I'm trying to find a more or less foolproof way to solve the following problem, and would be grateful if any of you can suggest a better way of doing the following.
My application is handling text that comes from a file and can be of unlimited length (in my current example I have 8,000 words in a text file). For a new project the text (String
) is loaded, tokenized (words), the tokens written to a graph model and displayed in a JTable
(where they can be tagged). The graph can be saved to XML (and must be, should the project be made loadable).
The table consists of 3 rows (token index, token text, tag).
The problem is, the process of writing each token to the graph model takes a long time (~7 min. for 8,000 wds.). Thus I need to display the JTable
before this writing process is completed and make it available for tagging. Not a big problem: Since the actual tokenization (clean & split String
) is fast, I can display the table based on the String rather than filling it from the graph model (for tokens and tags).

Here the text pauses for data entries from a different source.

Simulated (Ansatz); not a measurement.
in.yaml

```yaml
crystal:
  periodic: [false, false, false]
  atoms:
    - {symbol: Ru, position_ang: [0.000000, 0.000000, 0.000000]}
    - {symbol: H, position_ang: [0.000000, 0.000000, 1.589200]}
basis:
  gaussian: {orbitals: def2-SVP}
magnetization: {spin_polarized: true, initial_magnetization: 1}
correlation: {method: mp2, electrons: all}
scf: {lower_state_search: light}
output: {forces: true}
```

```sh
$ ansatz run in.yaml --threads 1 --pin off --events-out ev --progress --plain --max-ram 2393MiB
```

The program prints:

The problem is rather, that a) the writing-to-graph process must be finished before the model can be saved, and b) that I need to write tags to the model for tokens that might not exist yet (when the user is quicker than the application/the writing process for tokens, e.g. when s/he chooses a tag for the last of a large no. of words while the writing process has only just started). So I want to be able to check the table for newly set tags as soon as possible after the tagging action, check the graph whether the token for the tag exists yet, write the tag if it does, and re-check later if it doesn't.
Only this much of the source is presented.